Last year I waited until after week 4 to start talking about the NFL playoff picture and possiblities. This year I'm starting earlier (quite arguably too early, but the same potentially could have been said about starting after week 4). Granted, a full playoff picture cannot be created from one game using my method (any unplayed game within the season is scored as a 0-0 tie), but I can use the Broncos victory over the Ravens to see how that affects the teams playoff possiblity percentage (to calculate this, I do a series of runs where unplayed games are randomly decided although for each run one team is selected to go undefeated for the rest of the year and another team is chosen to lose the rest of their games - that data is used to determine when a team is eliminated from contention or when a team has locked up a playoff spot).
Before the season starts, every team has a 25% chance of winning their division and a 37.5% chance of making the playoffs based on random outcomes of the games breaking down to a 6.25% chance at being each of the playoff seeds 1 - 6. The result of last night's game affected those percentages for all of the teams in the AFC North and AFC West.
By winning the opening game of the season, the Broncos have increased their likelyhood of winning the West by 4.3% to 29.3%. As a result, each of the other teams in the West saw their likelyhood go down by 1.4% (to 23.6%). Denver also saw their likelyhood of making the playoffs increase 8.2% to 45.7%. Most of that increase came at the expense of the Ravens, but the other teams in the West had their overall percentage drop 0.4% to 37.1%.

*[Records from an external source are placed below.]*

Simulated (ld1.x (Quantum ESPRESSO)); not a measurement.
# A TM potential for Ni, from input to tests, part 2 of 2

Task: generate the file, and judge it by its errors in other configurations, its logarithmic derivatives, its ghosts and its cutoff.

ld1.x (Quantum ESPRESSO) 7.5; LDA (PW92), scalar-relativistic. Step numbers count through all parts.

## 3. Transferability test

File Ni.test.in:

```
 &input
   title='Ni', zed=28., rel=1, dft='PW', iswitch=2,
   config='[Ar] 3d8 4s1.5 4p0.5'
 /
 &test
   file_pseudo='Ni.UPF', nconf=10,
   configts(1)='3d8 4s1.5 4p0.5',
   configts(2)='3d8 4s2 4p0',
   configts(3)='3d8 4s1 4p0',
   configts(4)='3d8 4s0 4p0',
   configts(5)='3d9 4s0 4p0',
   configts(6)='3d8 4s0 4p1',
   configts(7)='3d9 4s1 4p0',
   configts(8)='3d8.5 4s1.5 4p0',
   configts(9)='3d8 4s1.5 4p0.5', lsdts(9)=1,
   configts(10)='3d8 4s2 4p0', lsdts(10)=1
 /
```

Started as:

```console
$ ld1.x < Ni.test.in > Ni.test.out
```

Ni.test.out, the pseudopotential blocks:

The affect on the teams in the North was the opposite of those in the West (not surprising). The Ravens, by losing, now win the division 20.7% of the time (down 4.3%) and make the playoffs 29.3% (down 8.2%). The other teams in the North benefit by winning the division an extra 1.4% of the time each (26.4%) and making the playoffs an extra 0.4% (37.9%).
There are affects on seeding percentages as well:
#1 | #2 | #3 | #4 | #5 | #6 | |
---|---|---|---|---|---|---|
Baltimore | 4.7% | 4.1% | 5.1% | 6.8% | 3.9% | 4.8% |
Rest of the AFC North | 6.2% | 6.4% | 6.6% | 7.2% | 5.7% | 5.8% |
Denver | 7.7% | 8.5% | 7.4% | 5.7% | 8.7% | 7.7% |
Rest of the AFC West | 6.3% | 6.1% | 5.9% | 5.2% | 6.8% | 6.7% |
These numbers are skewed by the "win-out" condition I add to my program (since in half the runs, an AFC team goes 16-0, and Denver only accounts for 1/16 of those). I imagine without that, the Broncos would end up the #1 more often than the #2 right now.
These numbers will obviously change greatly after the first week. And I am aware that most games are not a 50/50 proposition, but I don't have a better way to model the games than that, and I think it allows us to see a truer picture since you never know when a team will get hot or cold in the NFL. With the season so short (compared to the other major sports), anything can really happen.